Mason Tvert: Amendment 64 Repeal Effort Being Considered By 'Numerous' Colorado Lawmakers

The backers of Amendment 64 have announced a news conference for Friday morning to denounce what they are saying is an effort by an anti-legalization group's effort to repeal Colorado's recreational marijuana legislation.

Mason Tvert, the former co-director of the campaign behind Amendment 64 and current communications director of the Marijuana Policy Project, states that secretly "numerous Colorado state lawmakers are considering supporting a strategic maneuver to repeal Amendment 64 floated by anti-marijuana group Smart Colorado."

Tvert says that some lawmakers are considering putting this secret measure before Colorado voters on the November 2013 state ballot if voters don't pass a separate measure on marijuana taxes also on this November's ballot.

"We are surprised that legislators are even taking this proposal seriously," said Tvert in a statement. "Placing such a measure on the ballot would amount to extortion of the voters. They will be told that they must vote for whatever taxes the legislators choose in order to prevent the repeal of the constitutional amendment they just approved."

Any repeal effort of Amendment 64 would be a stark challenge for lawmakers since the measure is part of the state constitution and a repeal of it would have to also be constitutional. A two-thirds majority of the House and Senate is needed to place a repeal amendment on the ballot and with less than two weeks left on the legislative calendar this year, it could be nearly impossible to drum up enough support for a repeal.

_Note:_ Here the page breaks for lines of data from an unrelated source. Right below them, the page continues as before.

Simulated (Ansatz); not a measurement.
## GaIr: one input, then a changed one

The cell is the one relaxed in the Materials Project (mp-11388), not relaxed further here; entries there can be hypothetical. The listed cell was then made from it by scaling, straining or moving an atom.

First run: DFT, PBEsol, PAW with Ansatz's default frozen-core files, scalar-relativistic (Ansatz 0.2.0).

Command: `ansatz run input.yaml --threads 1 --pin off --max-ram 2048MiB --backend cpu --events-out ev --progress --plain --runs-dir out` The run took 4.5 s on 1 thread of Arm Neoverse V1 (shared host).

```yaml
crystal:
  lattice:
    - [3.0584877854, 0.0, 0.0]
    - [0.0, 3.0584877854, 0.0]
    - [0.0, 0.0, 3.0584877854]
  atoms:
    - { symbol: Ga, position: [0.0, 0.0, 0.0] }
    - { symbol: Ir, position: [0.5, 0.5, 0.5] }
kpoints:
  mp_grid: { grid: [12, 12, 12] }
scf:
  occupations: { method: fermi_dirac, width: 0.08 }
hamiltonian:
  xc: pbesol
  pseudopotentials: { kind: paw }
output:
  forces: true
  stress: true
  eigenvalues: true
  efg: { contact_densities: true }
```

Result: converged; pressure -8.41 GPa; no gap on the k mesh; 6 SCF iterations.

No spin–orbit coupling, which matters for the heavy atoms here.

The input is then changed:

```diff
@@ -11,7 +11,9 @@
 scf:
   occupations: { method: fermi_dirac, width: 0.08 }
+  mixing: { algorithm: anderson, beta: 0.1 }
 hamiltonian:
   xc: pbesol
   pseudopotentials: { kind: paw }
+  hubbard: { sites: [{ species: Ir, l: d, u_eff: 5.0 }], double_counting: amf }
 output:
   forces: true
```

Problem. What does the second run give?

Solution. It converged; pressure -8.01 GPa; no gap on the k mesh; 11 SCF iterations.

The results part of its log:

Tvert says that the the two ballot questions -- the one to establish the new tax rate and the one to repeal A64 if the tax measure fails -- would both be included in the same resolution.

No state lawmakers have spoken publicly about a repeal effort and Smart Colorado could not be reached for comment.

The House Finance Committee passed House Bill 1318 7-6 on Thursday which seeks a 15 percent excise tax and a 15 percent special sales tax on all marijuana purchases in the state.

Colorado voters would be asked to weigh in on the two additional 15 percent tax proposals and The Associated Press's Kristen Wyatt reported that some state lawmakers fear that voters will reject one or both of the tax proposals leaving the state stuck with the tab for enforcing pot sales but without the budget to pay for it.

Amendment 64 states that the first $40 million raised from the 15 percent excise tax would go to to school construction. And although many voters who supported A64 did so because it could raise money for schools, lawmakers are concerned that even fans of that excise tax rate and the use of its revenue could be turned off by a total tax rate that would exceed 30 percent.

Lawmakers' worries about marijuana tax and regulatory bills are understandable. Although HB-1318 passed, it did so narrowly in committee. The same is also true for HB-1317 which lays out the regulatory structure for recreational marijuana sales in the state has barely cleared two committee hearings on 6-5 votes.

However the lawmakers' fears may be unfounded. According to a new poll released today from Public Policy Polling that was provided to The Huffington Post by backers of Amendment 64, 77 percent of Colorado voters would support a 10 percent sales tax in addition to the 15 percent excise tax with only 18 percent saying they were opposed. The survey of 900 registered Colorado voters was conducted by Public Policy Polling from April 15-16.

The 15 percent special sales tax and 15 percent excise tax that is currently being debated by Colorado lawmakers would yield $90.9 million according to a new study by the Colorado Futures Center. In a statement, Amendment 64 backers said that state officials have told them that the cost to the state to enforce recreational marijuana regulations would not be greater than $30 million. Meaning that if lawmakers are really concerned about the current high proposed tax rates (15 percent sales, 15 percent excise) they could feasibly lower the sales tax to 10 percent which would still yield more than $60 million.

"If legislators are concerned that a special sales tax will not pass, they should consider reducing the tax rate to 10% instead of embracing the nuclear option proposed by anti-marijuana advocates," Tvert said in a Friday morning statement.

Smart Colorado, a vocal opponent to marijuana legalization in Colorado, is described on their website:

We are citizens from every county and corner of the state. We have banded together as individuals and organizations to form this nonpartisan, broad-based alliance dedicated to a responsible and reasonable approach to marijuana policy.

Using reputable science and sound principles of public health and safety, we advocate for smart policies that decrease marijuana use and its harm to our people, communities, businesses and healthcare system.

Smart Colorado puts the public’s interests ahead of the interests of the marijuana industry.

Colorado voters passed Amendment 64 last November making the limited sale, possession and growing of marijuana for recreational purposes legal for adults 21 and over. A64 states that adults can possess up to an ounce of pot, can grow as many as six marijuana plants at home (with only three flowering at any given time), but that home-grown marijuana can only be for personal use and cannot be sold, however, adults can gift one another up to an ounce of pot.

Proponents for Amendment 64 plan to hold their news conference at 11:30 a.m. on the west steps of the State Capitol Building.